Hi, I’m in trouble with distributed.barrier()
, I use this to let other ranks wait for rank0 to do test and save parm, when using DDP training all rank share param so I think no need to use all ranks to do test and save.
Some code here.
distributed.barrier() # first barrier
for epoch in range(resume_epoch, epochs):
tic = time.time()
if not cfg.data.transform.dali_pipe:
train_sampler.set_epoch(epoch)
train_one_epoch(model, train_loader, Loss, optimizer, epoch, lr_scheduler, logger, (top1_acc, loss_record, *train_dc),
scaler, gpu, args, cfg)
if is_first_rank:
one_epoch_time_cost = int(time.time() - tic)
train_speed = cfg.data.num_training_samples // one_epoch_time_cost
train_time_cost = "%02d:%02d:%02d" % seconds_to_time(one_epoch_time_cost)

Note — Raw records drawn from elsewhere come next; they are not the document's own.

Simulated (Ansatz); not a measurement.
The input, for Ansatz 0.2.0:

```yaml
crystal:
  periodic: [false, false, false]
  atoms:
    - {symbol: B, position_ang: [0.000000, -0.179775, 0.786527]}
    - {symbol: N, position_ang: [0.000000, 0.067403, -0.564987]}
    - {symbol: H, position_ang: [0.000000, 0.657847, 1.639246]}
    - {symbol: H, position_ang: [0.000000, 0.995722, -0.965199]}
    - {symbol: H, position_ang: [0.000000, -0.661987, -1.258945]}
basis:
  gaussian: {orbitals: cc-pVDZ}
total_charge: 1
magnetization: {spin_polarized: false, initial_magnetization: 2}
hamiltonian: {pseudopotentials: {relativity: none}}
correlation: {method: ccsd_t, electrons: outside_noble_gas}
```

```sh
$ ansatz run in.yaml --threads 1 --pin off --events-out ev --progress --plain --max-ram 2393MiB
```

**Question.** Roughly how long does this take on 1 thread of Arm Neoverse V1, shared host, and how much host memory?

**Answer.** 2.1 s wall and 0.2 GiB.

logger.info(f'Finish one epoch cost {train_time_cost}, speed: {train_speed} samples/s.')
if not cfg.test.no_test:
test(model, val_loader, Loss, epoch, logger, (top1_acc, top5_acc, loss_record), gpu)
acc = top1_acc.get()
checkpoint = {
'model': model.state_dict(),
'optimizer': optimizer.state_dict(),
'scaler': scaler.state_dict(),
'lr_scheduler': lr_scheduler.state_dict(),
}
torch.save(checkpoint, '{}/{}_{}_{:.5}.pt'.format(args.out_path, cfg.model.network, epoch, acc))
if acc > best_top1_acc:
old_backbone = '{}/{}_backbone_{:.5}.pth'.format(args.out_path, cfg.model.network, best_top1_acc)
if os.path.exists(old_backbone):
os.remove(old_backbone)
best_top1_acc = acc
torch.save(checkpoint['model'], '{}/{}_backbone_{:.5}.pth'.format(args.out_path, cfg.model.network, acc))
if cfg.data.transform.dali_pipe.enable:
train_loader.reset()
logger.info(f"rank:{gpu} got here.")
distributed.barrier()
logger.info(f"rank:{gpu} pass here.")
My issue is all rank could pass first barrier, and all rank could get second barrier but no one pass it.
Could you please give me some advice?